To do that, I'd have to write a recursive #define. Is it possible to do this, and if so, how? Of course, I started googling the question. And I accidentally stumbled upon a curious thread on cplusplus.com, I've even screenshoted it.

My colleague asked the same question I did. In response, he was told three times that the define recursion was impossible. He. He-he...

Keep in mind that I'm not the smartest person in the room. I just found the right link to Stack Overflow and only tried to sum up what I have learned.

How preprocessor works, or why macro command differs from function

Let's dig into how the C preprocessor works. In the above code (fire), we've already encountered the #define WIDTH 80. This is quite a standard case to define constants. Note: don't do this in C++, constexpr is a better option! Define-s have many unpleasant moments, which can be removed with constexpr. When the lexer encounters the WIDTH token, it replaces it with 80 before running the compiler. Macro commands can also be like functions. For example, the famous #define MIN(X, Y) (((X) < (Y)) ? (X) : (Y)) macro. Note: don't do it like that! In the third decade of the 21st century, I don't see any reason to continue using code from the 70s.

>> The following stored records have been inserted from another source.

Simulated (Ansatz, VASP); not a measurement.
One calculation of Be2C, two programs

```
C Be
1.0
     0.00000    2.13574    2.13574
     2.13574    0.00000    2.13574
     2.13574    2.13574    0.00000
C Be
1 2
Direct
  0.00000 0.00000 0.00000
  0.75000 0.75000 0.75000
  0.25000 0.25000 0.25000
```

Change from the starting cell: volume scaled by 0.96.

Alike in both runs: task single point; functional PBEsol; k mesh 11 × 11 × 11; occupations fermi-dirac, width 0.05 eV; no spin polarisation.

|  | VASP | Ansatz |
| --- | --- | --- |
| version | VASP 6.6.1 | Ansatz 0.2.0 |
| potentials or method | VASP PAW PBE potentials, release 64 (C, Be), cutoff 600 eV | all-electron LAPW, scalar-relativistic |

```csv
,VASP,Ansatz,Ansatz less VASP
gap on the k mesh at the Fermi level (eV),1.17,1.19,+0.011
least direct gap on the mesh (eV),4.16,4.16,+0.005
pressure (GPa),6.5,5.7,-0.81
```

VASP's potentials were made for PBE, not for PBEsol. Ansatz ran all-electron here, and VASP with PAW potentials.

The "execution," or rather the extension of macro commands, is purely textual. The preprocessor doesn't understand the C language. So, if you give it MIN(habracadabra, circ][(beg+++)), it'll happily convert it to (((habracadabra) < (circ][(beg+++))) ? (habracadabra) : (circ][(beg+++)! Check it yourself with gcc -E source.c.

When we want to use a function-like macro command, and we see the similar syntax, most programmers assume that it works like a function too. This means that we first evaluate the parameter values and then pass in the body of the parent macro command. Often, resembles, but not always. The preprocessor isn't the C language, and macros don't behave that way—the example with MIN is proof of that.

Let me give a guide for expanding macro commands in the order in which they're executed:

  • casting to string (there's no the # operator in the article);
  • substituting arguments for parameter names (without expanding the tokens);
  • token concatenation (there are many ## operators in the article);
  • expanding parameter tokens;
  • rescanning and expanding the result.

These are dark times, or it's time for black magic

Let's look at the simplest example of tail recursion (in C):

void recursion(int d) {
    printf("%d ", d);
    if (d!=0) recursion(d - 1);
}

If we call recursion(3), the screen will display 3 2 1 0. We need to learn how to do something like that using only macros. OK, let's go through the ingredients one by one, starting with the simplest and working our way up. We need to know:

  • how to decrement;
  • how to do conditional branching;
  • how to check a numeric value for null;
  • how to make a recursive call.

Decrement

Let's start with the first one—how to decrement. The preprocessor is pretty silly. It just replaces text. This may be annoying, but it also allows you to manipulate parts of expressions if you want to. So, it makes a certain sense.

The preprocessor doesn't know anything about arithmetic. It just makes text substitutions, which make things a bit tricky. Let's make the first try:

ssloy@home:~$ gcc -P -E - <<<'
#define DEC(n) n – 1
DEC(3)
'
3 - 1

Just to make things clear, I'll run GCC directly on the code from the command line, so you can see both the code and the preprocessor output. So, the DEC(3) macro command doesn't expand into the desired constant, 2, but into the 3-1 expression.

No problem, let's be crafty and use the token concatenation.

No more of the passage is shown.